This is the end, my friend, Daredevil. Well, not really. The current volume of Daredevil ends with this issue. However, we know that Matt Murdock will soon be leaving his longtime home of Hell’s Kitchen, New York City for San Francisco with a relaunched “All-New Marvel Now” Daredevil #1. The big cliffhanger of the last issue was that Murdock was admitting in a court of law that he was, in fact, Daredevil. So this issue determined whether this was a trick or whether the truth was really out.   As I mentioned in my review of the last issue, Daredevil’s identity as Matt Murdock has come out before, but then he tried to hide it again. It wasn’t so much for himself as to preserve his law partnership with Foggy Nelson. Obviously, there are some legal/ethical problems if a lawyer involved in a case is using his vigilante identity to gain information, not to even get into superpowers. However, this issue doesn’t pull punches regarding Murdock’s admission in Daredevil #35. In #36, he not only admits in court to being Daredevil, but he reveals his origin and powers.  

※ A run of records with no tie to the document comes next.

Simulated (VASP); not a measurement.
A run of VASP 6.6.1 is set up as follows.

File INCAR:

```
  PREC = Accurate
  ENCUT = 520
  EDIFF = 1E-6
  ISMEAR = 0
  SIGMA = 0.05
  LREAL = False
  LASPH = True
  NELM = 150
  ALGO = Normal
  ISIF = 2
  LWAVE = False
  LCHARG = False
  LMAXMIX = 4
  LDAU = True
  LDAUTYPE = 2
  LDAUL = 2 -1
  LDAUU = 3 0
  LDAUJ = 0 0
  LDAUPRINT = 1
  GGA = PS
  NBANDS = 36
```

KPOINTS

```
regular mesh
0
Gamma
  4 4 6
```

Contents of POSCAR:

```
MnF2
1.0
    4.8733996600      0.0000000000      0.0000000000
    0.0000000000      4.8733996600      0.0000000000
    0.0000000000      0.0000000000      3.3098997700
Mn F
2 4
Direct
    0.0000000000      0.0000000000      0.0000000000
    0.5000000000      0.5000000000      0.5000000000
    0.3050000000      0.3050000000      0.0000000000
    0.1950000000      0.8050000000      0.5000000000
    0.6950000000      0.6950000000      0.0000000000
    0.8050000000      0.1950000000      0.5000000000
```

  Murdock had been backed in the corner by the white supremacist group Sons of the Serpent, who have learned his identity and are blackmailing him with the information. Murdock effectively renders their hold on him irrelevant when he admits to everyone that he’s Daredevil. This makes the Serpents come after him in the courtroom, but they’re really no match for hornhead’s radar and combat skills.   This issue makes clear that the revelation of Daredevil’s identity is definite and complete. Other superheroes are even shown reacting to the news. Though Murdock will be moving to California (where he can practice law after being disbarred by New York state), his identity will follow him everywhere. It’s a bold move by Waid because there doesn’t seem to be a way to undo this. For the foreseeable future, Matt Murdock’s identity as Daredevil will be common knowledge. It will be interesting to see how Waid pushes this, especially when Murdock starts practicing law again in California.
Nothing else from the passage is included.